It appears that pending dust sbtc deposits persist in the Emily API database as well. The attack does not depend on this, so it is a separate bug, but it does make the attack easier and cheaper to conduct.

References

Branch: https://github.com/stacks-network/sbtc/tree/immunefi_attackaton_1.0

Commit on branch: https://github.com/stacks-network/sbtc/commit/79e0caf06f079cee08831fdc13d21de5459170b9

Link to Proof of Concept

https://gist.github.com/blobism/fe8b73143d50f6dbf7346620297c1055

Proof of Concept

This PoC demonstrates an attack with just 1 BTC transaction of 2,000 sbtc deposits. A highly effective attack would increase the number of sbtc deposits in the BTC transaction, and it would use multiple BTC transactions, but this is just to demonstrate that the vulnerability is real.

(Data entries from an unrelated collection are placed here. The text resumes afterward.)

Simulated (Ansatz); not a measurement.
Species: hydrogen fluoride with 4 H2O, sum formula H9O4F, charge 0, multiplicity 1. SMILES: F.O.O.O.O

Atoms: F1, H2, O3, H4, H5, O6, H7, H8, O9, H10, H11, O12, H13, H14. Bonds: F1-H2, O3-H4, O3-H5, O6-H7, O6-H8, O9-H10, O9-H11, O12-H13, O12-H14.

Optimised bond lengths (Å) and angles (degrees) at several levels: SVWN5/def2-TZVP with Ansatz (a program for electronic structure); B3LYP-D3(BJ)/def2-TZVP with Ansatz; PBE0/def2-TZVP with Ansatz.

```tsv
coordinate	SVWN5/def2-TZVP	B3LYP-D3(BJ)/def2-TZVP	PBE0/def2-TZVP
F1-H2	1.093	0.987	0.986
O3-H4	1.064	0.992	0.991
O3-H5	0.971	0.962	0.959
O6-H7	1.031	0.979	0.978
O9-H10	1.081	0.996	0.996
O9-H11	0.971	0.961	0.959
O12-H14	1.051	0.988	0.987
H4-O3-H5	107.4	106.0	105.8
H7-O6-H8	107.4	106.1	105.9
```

To start, swap out the current demo_cli.rs with the one in the provided Gist: https://gist.github.com/blobism/fe8b73143d50f6dbf7346620297c1055

Change this to make Bitcoin block times a bit closer to reality:

diff --git a/docker/docker-compose.yml b/docker/docker-compose.yml
index 55bfab2e..113ad343 100644
--- a/docker/docker-compose.yml
+++ b/docker/docker-compose.yml
@@ -11,7 +11,7 @@ x-common-vars:
   - &BITCOIN_RPC_PASS devnet
   - &MINE_INTERVAL ${MINE_INTERVAL:-1s}
   - &MINE_INTERVAL_EPOCH25 ${MINE_INTERVAL_EPOCH25:-1s} # 1 second bitcoin block times in epoch 2.5
-  - &MINE_INTERVAL_EPOCH3 ${MINE_INTERVAL_EPOCH3:-15s} # 15 second bitcoin block times in epoch 3
+  - &MINE_INTERVAL_EPOCH3 ${MINE_INTERVAL_EPOCH3:-120s} # 120 second bitcoin block times in epoch 3
   - &NAKAMOTO_BLOCK_INTERVAL 2 # seconds to wait between issuing stx-transfer transactions (which triggers Nakamoto block production)
   - &STACKS_20_HEIGHT ${STACKS_20_HEIGHT:-0}
   - &STACKS_2_05_HEIGHT ${STACKS_2_05_HEIGHT:-203}

Add this to observe the large BTC transaction being loaded repeatedly:

diff --git a/signer/src/block_observer.rs b/signer/src/block_observer.rs
index f57288f6..1fbcf10b 100644
--- a/signer/src/block_observer.rs
+++ b/signer/src/block_observer.rs
@@ -220,6 +220,9 @@ impl<C: Context, B> BlockObserver<C, B> {
         let bitcoin_client = self.context.get_bitcoin_client();
         let is_mainnet = self.context.config().signer.network.is_mainnet();

+        let requests_len = requests.len();
+        let mut i = 0;
+
         for request in requests {
             let deposit = request
                 .validate(&bitcoin_client, is_mainnet)
@@ -237,6 +240,9 @@ impl<C: Context, B> BlockObserver<C, B> {
                 Err(_) => "failed",
             };

+            tracing::info!("Loading deposit BTC transaction: {i}/{requests_len}");
+            i += 1;
+
             metrics::counter!(
                 Metrics::DepositRequestsTotal,
                 "blockchain" => BITCOIN_BLOCKCHAIN,

Start up the docker environment:

make devenv-down && make build && docker compose -f docker/docker-compose.yml --profile default --profile bitcoin-mempool --profile sbtc-signer build && make devenv-up

Wait a few minutes for things to get set up, then run the command below. This will submit 1 BTC transaction with 2,000 sbtc deposit requests of 330 satoshis each (just at the BTC dust limit to make the BTC transaction valid):

cargo run -p signer --bin demo-cli deposit --amount 330 --max-fee 1

Now watch the logs of one of the signers as it keeps fetching the large BTC transaction. Since it takes some time to submit all the deposits to the Emily API with the current script, it may happen that the signer sees only some of the deposit requests on the first round. You can simply wait until the following fetching round, where it will see all 2,000 deposit requests.

docker logs -f sbtc-signer-1

And watch the memory usage of the signers grow to multiple GB:

docker stats